Students now arrive with astronomical test scores (many members of the 2006 team, this film’s focus, scored perfectly on the math SATs) and sincere dedication to homework. They play basketball too, even if some were cut from their high school teams. Here, they get “a second chance to be athletes.” And, with no athletic scholarships, Dow notes, the Caltech team is comprised of “whoever shows up the first day of practice.”
But for Dow and the team, as well as alumni who played on previous teams, none of this is bad. True, as technical engineering sophomore Yang Hai says, “There are a lot of lowlights in every game that you just sort a want to erase from memory.” Still, each game is another chance to break the streak. On the one hand, as narrator David Duchovny says, “The odds of a team losing this many games are so hard to calculate that it would take an entire team of mathematicians to figure it out” (his signature deadpan is the only way to deliver this overwritten line). On the other hand, Dow observes, “Part of what they do [at Caltech] is let the rest of the world know why things are not impossible.” Just so, the film intimates, when the players take the court, they just might have a chance to do just that, calculations be damned.
Quantum Hoops leans heavily on this chance as a plot device. It helps to build suspense, create expectations in the fashion made popular in recent uplifting sports documentaries like Go Tigers!, Through the Fire: The Sebastian Telfair Story or Heart of the Game. The team starts losing by fewer and fewer points, and the best players — Jordan Carlson and Day Ivey — begin to embody something like hope. Following in the footsteps of other storied Beavers, Carlson makes moves that impress his coach and give his team opportunities. Having weathered a couple of seasons’ worth of “smart kid jokes” (“You’re so smart, how come you can’t make a free throw?”), Carlson is pleased not to be losing by 40 and 60 points.

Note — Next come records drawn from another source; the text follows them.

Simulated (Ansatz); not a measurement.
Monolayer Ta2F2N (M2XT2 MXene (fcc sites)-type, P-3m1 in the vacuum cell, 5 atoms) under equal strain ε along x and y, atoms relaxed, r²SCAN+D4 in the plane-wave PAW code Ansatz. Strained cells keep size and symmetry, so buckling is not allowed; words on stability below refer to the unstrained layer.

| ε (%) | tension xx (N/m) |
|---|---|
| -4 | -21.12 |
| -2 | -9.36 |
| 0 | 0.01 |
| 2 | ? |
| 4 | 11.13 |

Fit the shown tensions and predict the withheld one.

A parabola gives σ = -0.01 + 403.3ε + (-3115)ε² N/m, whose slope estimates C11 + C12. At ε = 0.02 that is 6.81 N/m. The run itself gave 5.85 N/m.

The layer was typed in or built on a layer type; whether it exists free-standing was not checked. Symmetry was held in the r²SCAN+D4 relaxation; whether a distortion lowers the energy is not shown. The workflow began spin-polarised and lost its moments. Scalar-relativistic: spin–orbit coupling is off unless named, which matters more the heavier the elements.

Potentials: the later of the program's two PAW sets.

The film is not all about this team, though, and spends a few too many minutes making the underdog case. One strategy is to provide history by way of sometimes interesting filler, stats and images concerning early triumphs and actual attention to sports (mostly football). Former Beaver Fred Newman, now a computer programmer for IBM, holds several Guinness records, including consecutive free throws and consecutive free throws made while blindfolded. The film’s resort to historical short-hands is sometimes tedious: a shot of a soldier in Vietnam on top of a guitar track signals “the ’60s,” a montage of poor playing is accompanied by “Rescue Me.”
Other background stories involve other sorts of celebrities: one break in a previous losing streak was made against a team coached by Greg Popovich, known since his stint at Pomona-Pitzer (1980-’87) as the coach for the San Antonio Spurs. “I just remember thinking,” he says, “‘I’m gonna be the coach of the team that breaks their streak’… I provided a great deal of enjoyment for about 15 or 20 people, I remember that.”
The film’s other favorite distraction from actual games is to look at the nerdy lives of Caltech students. The housing system, says Duchovny, has been described as “Hogwarts for science, part dorm, part fraternity.” The kids who live in those dorms, so wacky and charismatic, provide charming moments apropos of nothing much. The irrepressible David Liu explains how “scientists” think, and why basketball provides a break. “In general,” he says, standing in his lab, “when you talk about a science experiment, you want to see some gooey slime or some green things bubbling… Or, on the other side of the spectrum, you expect something really bizarre to pop out, all of a sudden, ‘Oh oh, my goodness, an alien!’ or ‘Oh my goodness, here, eureka! Something I never expected!'”
If Quantum Hoops is not precisely “something unexpected,” it does raise worthy questions about the expectations it evokes and fulfills. For one thing, the enduring appeal of sports films is premised on freakish spectacle — the vigorous slam dunk, the brilliant run, the soaring catch. But when triumph is less plainly visible, how can it be measured or appreciated? What if winning is not synonymous with success, and the “journey,” as Arthur Ashe said, is most significant? Perhaps most importantly, how might competition be rethought, so that a variety of achievements and competitors can “count”? The possibilities can only multiply.